March 30, 2017 Columbia University (by Jan Svejnar) For the last five years the global economy has grown at a disappointingly slow rate of about 3 percent. Every year the rate of growth fell below expectations and this gradually resulted in lower future output expectations and reduction in spending and potential GDP growth.
Global economic activity is now projected by many institutions to accelerate in the next few years. There is considerable uncertainty about the actual outcome, however, given the fragile political and economic situation in Europe and the as yet not fully defined policies of the new U.S. administration.
There are both upside and downside risks to economic growth. In particular, global growth will accelerate if Europe finally enters an extended period of substantial economic boom and the US and China policy stimulus turns out to be sizable. On the negative side one observes growing uncertainty a tendency toward inward-looking policy orientation and protectionism in the US, possible tightening in global financial conditions, increased geopolitical tensions, and a possible economic growth slowdown in China below the expected 6.5percent.
Europe is showing signs of broader economic recovery, but the situation is fragile with Brexit, potential Frexit, precarious situation of Italian banks, and rotation at the helm of the European Central Bank. China’s economic policies have been effective. The risk to China’s growth comes primarily from potentially weak external demand, shocks to international trade, and slower private investment. In the US, the question arises about the size and composition of the fiscal stimulus, the actions of the FED, and the response of the business and household sectors. What is crucial is whether the US stimulus package will bring about dynamic effects in terms of rising productivity or just greater indebtedness of the economy.
The following are key developments to watch out for as we move forward:
Will there be a turn to protectionism in trade, FDI and technology transfer policies, which would have a negative effect on growth?
Will we observe a continuation of the slowdown in investment growth in emerging market economies, where it fell from double digits to less than 4 percent in recent years?

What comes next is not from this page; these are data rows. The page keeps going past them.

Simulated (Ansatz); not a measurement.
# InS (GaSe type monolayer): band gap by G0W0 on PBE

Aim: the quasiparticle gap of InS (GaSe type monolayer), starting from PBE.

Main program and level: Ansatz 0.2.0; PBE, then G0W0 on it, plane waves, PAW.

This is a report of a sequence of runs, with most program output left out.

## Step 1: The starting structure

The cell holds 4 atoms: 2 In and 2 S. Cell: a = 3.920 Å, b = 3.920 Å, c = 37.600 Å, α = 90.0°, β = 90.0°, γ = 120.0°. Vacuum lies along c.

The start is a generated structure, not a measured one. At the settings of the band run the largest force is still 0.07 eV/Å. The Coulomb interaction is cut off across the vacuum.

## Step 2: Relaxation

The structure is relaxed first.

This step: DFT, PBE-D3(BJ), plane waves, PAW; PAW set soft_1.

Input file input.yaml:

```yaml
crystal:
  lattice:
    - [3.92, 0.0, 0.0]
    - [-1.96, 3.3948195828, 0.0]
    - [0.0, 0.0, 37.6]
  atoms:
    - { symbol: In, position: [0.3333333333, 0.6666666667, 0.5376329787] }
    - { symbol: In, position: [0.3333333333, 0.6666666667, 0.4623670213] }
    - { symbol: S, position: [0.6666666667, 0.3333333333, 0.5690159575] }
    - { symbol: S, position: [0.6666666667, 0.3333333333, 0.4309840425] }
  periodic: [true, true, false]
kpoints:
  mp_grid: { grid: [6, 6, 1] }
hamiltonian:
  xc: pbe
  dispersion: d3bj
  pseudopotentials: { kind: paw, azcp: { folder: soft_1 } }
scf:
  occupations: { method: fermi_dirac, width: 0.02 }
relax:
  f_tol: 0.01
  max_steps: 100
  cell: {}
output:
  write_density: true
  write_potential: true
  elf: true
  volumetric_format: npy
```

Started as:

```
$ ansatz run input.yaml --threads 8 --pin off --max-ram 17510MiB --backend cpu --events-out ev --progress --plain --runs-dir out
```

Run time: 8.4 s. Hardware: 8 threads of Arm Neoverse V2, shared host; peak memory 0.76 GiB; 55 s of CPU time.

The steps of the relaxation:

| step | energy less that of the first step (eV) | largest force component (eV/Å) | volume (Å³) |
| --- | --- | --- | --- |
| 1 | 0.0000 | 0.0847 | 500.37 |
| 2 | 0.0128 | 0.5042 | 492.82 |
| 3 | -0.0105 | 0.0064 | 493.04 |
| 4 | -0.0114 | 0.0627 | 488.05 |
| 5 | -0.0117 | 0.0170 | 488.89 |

In Europe, will Brexit and other centrifugal tendencies lead to a greater risk of disintegration of the Eurozone or the EU?
In the US, will the FED persevere in meeting its targets of creating full employment and getting inflation to 2 percent; will the upcoming policy changes result in acceleration of domestic business investment?
Will financial vulnerabilities in a number of key countries translate into economic crises?
Will emerging market economies, especially China and India, play a bigger role in sustaining a co-operative global order?
Will the interplay between economics and geopolitics become a defining feature of global economic growth and stability?
Overall, the world economy has great strengths and considerable potential for growth. The risks and uncertainties are mostly brought about by potential policy steps rather than external shocks. It is up to the key global policy makers to realize or waste the opportunity for further advancement.